Ms. Atlas needs no introduction to East End audiences, nor does her band, which features Johnny Blood on electric guitar, Brett King on bass, Denny McDermott on drums, Joe Delia on keyboards, and Greg McMullen on pedal steel guitar. The group has opened for Elvis Costello, Lucinda Williams, Toots and the Maytals, Jimmy Buffett, and Crosby, Stills, and Nash, among others.
In her own words, “A description of what I do would fall somewhere between part back-street poet and part David Lee Roth-wannabe. (High Eighties David Lee Roth thank you very much). I go deep, I sweat, I laugh, I howl, I purge, and I have an enormous amount of sweaty kooky fun at my shows.” It’s no wonder tickets to the series opener were selling fast as of press time.
Saturday’s show is billed by the theater as “a high-energy country and rockabilly revue.” Mr. Casey and his evolving band, the Lone Sharks, have shared the bill with such roots rock acts as Wanda Jackson, the Band, Bo Diddley, NRBQ, and the Ventures. A singer-songwriter-guitarist, Mr. Casey’s songs have been used on the soundtracks of television and feature films, including “The Killing Season” with Robert De Niro. In 2015, he received the Long Island Sound Award from the Long Island Music Hall of Fame “for contributions to the Island’s musical landscape.”
A bassist, Mr. Chrysler’s music takes its influence from rockabilly, blues, western swing, and honky-tonk. He grew up listening to Elvis Presley, Carl Perkins, Bob Wills, and Johnny Cash, and his recent CD, “Hillbilly Funpark,” includes 16 tracks written by him.
On Jan. 17, Ms. Atlas will be joined by Brian Mitchell for a night of New Orleans-inspired music. Mr. Mitchell, a keyboardist, has performed with Bob Dylan, Bruce Springsteen, B.B. King, Billy Preston, Little Feat, Dolly Parton, Rosanne Cash, Buster Poindexter, and Allen Toussaint, and has appeared on five Grammy Award-winning recordings, including three with Levon Helm. He was inducted into the New York Blues Hall of Fame in 2015.
Randi Fishenfeld, a fixture in the Fireside Sessions series for more than 10 years, will return on Jan. 24. A criminal lawyer turned electric-violin virtuoso and the series’ most requested guest performer, she has worked with Clarence Clemons, Bruce Springsteen, Nestor Torres, Chad Smith of Red Hot Chili Peppers, and many others. Her repertoire includes Latin, metal, blues, rock, fusion, klezmer, and R&B, as well as classical. “When she goes into her patented Roma number onstage, she becomes possessed by the music,” said the Broward Palm Beach New Times. “She goes crazy, and the club crowds go crazy with her.”

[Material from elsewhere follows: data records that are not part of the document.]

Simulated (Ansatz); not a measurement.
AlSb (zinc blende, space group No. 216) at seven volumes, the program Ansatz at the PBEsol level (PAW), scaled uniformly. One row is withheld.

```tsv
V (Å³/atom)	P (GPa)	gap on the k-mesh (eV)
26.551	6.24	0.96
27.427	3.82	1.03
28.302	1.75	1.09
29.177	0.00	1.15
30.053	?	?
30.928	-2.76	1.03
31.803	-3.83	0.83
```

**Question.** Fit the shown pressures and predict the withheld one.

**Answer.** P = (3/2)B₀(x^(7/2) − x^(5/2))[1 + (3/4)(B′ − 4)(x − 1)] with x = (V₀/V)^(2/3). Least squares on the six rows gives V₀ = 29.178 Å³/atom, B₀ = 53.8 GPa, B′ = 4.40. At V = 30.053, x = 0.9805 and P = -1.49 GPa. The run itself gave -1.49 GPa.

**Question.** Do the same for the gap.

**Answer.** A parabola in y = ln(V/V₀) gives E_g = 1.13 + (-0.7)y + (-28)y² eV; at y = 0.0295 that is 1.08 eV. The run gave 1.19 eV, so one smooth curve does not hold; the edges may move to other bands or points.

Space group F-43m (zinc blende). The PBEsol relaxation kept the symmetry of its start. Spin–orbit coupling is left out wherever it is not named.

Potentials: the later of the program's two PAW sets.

The series will conclude on Jan. 31 with Jonny Rosch, another of Ms. Atlas’s recurring guest artists. Mr. Rosch has been performing and recording as a vocalist, keyboardist, harmonica player, guitarist, and songwriter for over 40 years. The lead singer and front man for the original Blues Brothers Band, he has recorded or performed with Bo Diddley, Lou Reed, Joan Jett, Billy Squier, Carly Simon, and Alice Cooper, and opened for Paul Simon, Joe Walsh, Johnny Winter, and many others.
All shows begin at 8 p.m. Tickets range in price from $44 to $56.